Phrases like “gimmicky bullshit,” “insult to the punk rock community,” and “retarded Sesame Street music” are some more popular criticisms. (Jeez, kids. Learn some history. Trailblazing vocals-and-synth duo Suicide were embraced by the early New York punks, and Big Black loved their Roland drum machine so much they made him a member of the band!) Sometimes anti-Atom sentiments find themselves in e-mails, sometimes they are taken out as advertisements in fanzines that read “Fuck Atom and His Package … the jokes [sic] over funny man.” Sometimes they are screamed at him at shows.

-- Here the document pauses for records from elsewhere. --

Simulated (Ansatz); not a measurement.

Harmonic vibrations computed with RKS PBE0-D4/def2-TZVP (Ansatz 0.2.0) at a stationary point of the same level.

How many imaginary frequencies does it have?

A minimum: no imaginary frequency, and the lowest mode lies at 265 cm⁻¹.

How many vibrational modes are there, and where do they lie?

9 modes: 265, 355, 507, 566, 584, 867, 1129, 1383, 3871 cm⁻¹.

“For the most part I can deal with heckling. And usually it’s really fun to have interaction, whether it’s positive or negative. It gives me something to do other than play the songs. I played one show with [cult-joke-rockers] Tenacious D in Philadelphia, where pretty much everybody there in the 700-person capacity hall was screaming at me. Lots of things that I can’t repeat right at this second,” says Goren, subconsciously watching his mouth in the presence of his grandma.

• •

The road-weary Goren arrived in Gainesville on a humid Tuesday. After an oil change and some foreign potato-dumpling pasta that he had trouble pronouncing the name of, he drove to the Common Grounds in his mom’s mini-van.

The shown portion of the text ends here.